-Mconcur problems in pgf90

I am getting incorrect results from a long Fortran 90 program, so I boiled it down to the basic form shown below.

I compile using “pgf90 -o basic -fastsse -Mconcur -Minfo basic.f90”.
-Minfo says (for the “do ix …” line) “parallel code for non-innermost
loop generated; block distribution”

When run, it prints the wrong answers for a() - a mix of 3.0, 4.0, 6.0
(should all be 6.0).

Deleting the -fastsee makes no difference.

It does give the correct answer, 6.0 for all a(), if compiled without the
-Mconcur switch.

Also, it gives the correct answer, with -Mconcur, if the commented “if”
statement is uncommented, in which case info reports no parallel code

Also, it gives the correct answer, with -Mconcur, if I compile with
-Mbounds (no bounds violations reported), in which case info reports no
parallel code generated.

My machine is a dual processor AMD Opteron, 64-bit Redhat Linux
system. PGI work station compiler version 5.2.

The environment variable NCPUS is 2.

No doubt I am doing something wrong, but I can’t see what. It looks to
me like the parallel code generated using -Mconcur is not working

program basic

implicit none

integer :: ix
integer :: iy

real :: sum
integer :: ns

real, dimension(10, 10) :: a, b

a = 6.0

do ix = 1, 10
do iy = 1, 10

ns = 1
sum = a(ix,iy)

if(ix-1 >= 1) then
sum = sum + a(ix-1,iy)
ns = ns + 1
end if

if(ix+1 <= 10) then
sum = sum + a(ix+1,iy)
ns = ns + 1
end if

if(iy-1 >= 1) then
sum = sum + a(ix,iy-1)
ns = ns + 1
end if

if(iy+1 <= 10) then
sum = sum + a(ix,iy+1)
ns = ns + 1
end if

! if(ix == 5 .and. iy == 5) write(6,*) sum, ns

b(ix,iy) = sum/float(ns)

end do
end do

a = b

write(6,*) a

end program basic

Hi Russell,

Thanks for a very good write-up! It appears to me like this is a bug with “-Mconcur”. The code fails at 1 thread so its most likely a problem with the generated assembly code. It works if only one of the if statements is used. So its somehow getting confused on the second if statement. I’ll go ahead and submit a TPR, and we’ll see if we can determine exactly what’s going on.

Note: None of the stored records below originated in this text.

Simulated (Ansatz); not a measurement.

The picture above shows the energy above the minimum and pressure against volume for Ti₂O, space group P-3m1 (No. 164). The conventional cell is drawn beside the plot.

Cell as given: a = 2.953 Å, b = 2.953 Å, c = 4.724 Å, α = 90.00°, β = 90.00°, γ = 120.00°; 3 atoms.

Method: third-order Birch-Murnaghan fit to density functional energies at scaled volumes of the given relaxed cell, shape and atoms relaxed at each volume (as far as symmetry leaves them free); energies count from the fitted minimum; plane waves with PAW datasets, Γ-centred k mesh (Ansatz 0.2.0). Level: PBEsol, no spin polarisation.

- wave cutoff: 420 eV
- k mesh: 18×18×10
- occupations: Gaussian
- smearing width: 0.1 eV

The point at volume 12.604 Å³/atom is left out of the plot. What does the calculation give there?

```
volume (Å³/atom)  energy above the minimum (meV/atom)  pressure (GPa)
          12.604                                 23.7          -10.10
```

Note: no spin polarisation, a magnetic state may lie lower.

As a work around, we can use OpenMP to parallelize the loop. Before the ix do loop add:

!$OMP DO PRIVATE (sum, ns)

and add the following after the second end do


Compile the code using “-mp” and the set “NCPUS”.

I’ll try and keep you posted with any progress, but for now hopefully using OpenMP will get you on track.

  • Mat

FYI, I added TPR3332.